When a deep fall of snow brings the 11.37 from London's Euston Station to a halt in a rural area on Christmas Eve, the scene shifts to a country house cut off from the world by bad weather (a favourite scenario of mine!) as the continuing storm sets in motion a tale of the strange events related in Mystery In White: A Christmas Crime Story by J. Jefferson Farjeon.
Four occupants of the third-class carriage have abandoned the snowbound train in an attempt to walk to a station about six miles away in hopes of continuing their journey from there. The quartet consists of milquetoast clerk Robert Thomson, on his way to visit an aunt, platinum blonde chorus girl Jessie Noyes, who absolutely must get to Manchester that day for professional reasons, and siblings David and Lydia Carrington, who are going to spend Christmas at their uncle's town house.

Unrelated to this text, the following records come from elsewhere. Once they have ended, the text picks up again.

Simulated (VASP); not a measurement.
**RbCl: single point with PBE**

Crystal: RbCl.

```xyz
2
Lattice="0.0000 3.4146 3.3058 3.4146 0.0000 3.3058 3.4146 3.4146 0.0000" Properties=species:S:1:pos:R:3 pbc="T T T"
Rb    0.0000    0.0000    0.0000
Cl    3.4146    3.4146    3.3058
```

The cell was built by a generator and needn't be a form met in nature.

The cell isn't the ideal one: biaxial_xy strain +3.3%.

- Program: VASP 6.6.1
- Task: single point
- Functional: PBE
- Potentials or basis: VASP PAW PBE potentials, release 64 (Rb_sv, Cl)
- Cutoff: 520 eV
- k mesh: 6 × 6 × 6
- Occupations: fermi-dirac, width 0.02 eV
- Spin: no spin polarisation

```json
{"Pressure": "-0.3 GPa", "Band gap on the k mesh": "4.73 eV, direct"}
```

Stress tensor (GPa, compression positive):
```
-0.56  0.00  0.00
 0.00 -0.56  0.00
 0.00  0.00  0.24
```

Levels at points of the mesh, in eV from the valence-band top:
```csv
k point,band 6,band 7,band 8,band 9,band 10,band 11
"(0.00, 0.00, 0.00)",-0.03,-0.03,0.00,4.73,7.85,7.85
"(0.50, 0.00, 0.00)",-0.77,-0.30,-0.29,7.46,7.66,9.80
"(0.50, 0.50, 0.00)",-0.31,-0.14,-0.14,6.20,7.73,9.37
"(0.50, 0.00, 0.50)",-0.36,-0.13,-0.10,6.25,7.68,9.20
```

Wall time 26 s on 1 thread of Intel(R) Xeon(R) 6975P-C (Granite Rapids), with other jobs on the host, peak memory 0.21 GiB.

The two other travellers in their compartment do not accompany them: there's an elderly bore name of Hopkins, who thinks the idea is madness, and Edward Maltby, an older man and member of the Royal Psychical Society. The latter has plans to visit an old house at Naseby in connection with the ghost of Charles I but has suddenly bolted from the train, much to the others' surprise.
Circumstances thwart the attempt to reach the station and the quartet are forced to take shelter in the house mentioned, which they are able to enter through the unlocked front door. Yet although the place is deserted, there's a kettle boiling, tea is laid out in the drawing room, fires have been lit -- and a bread-knife lies on the kitchen floor. A suggestive situation to say the least.
There's a sense of menace about the place and when the decamped Maltby and a Cockney giving his name as Smith show up the atmosphere becomes even more ominous. Particularly when Smith subsequently runs or rather flounders off and the bore Hopkins is rescued from the storm by Carrington and Thomson. Hopkins claims he is on his way to locate a constable because a dead man has been found in the compartment next to the one occupied by those now in the house. But is what he says true?
And that's just the start of this complex and engrossing mystery.
My verdict: The solution to the mystery gives one pause at first and yet, after consideration, the reader must admit it fits with all that went before. I read this novel at one sitting. Can there be any higher recommendation than that?
Mystery In White: A Christmas Crime Story by J. Jefferson Farjeon is available from Poisoned Pen Press as part of their reprints of the British Library Crime Classics.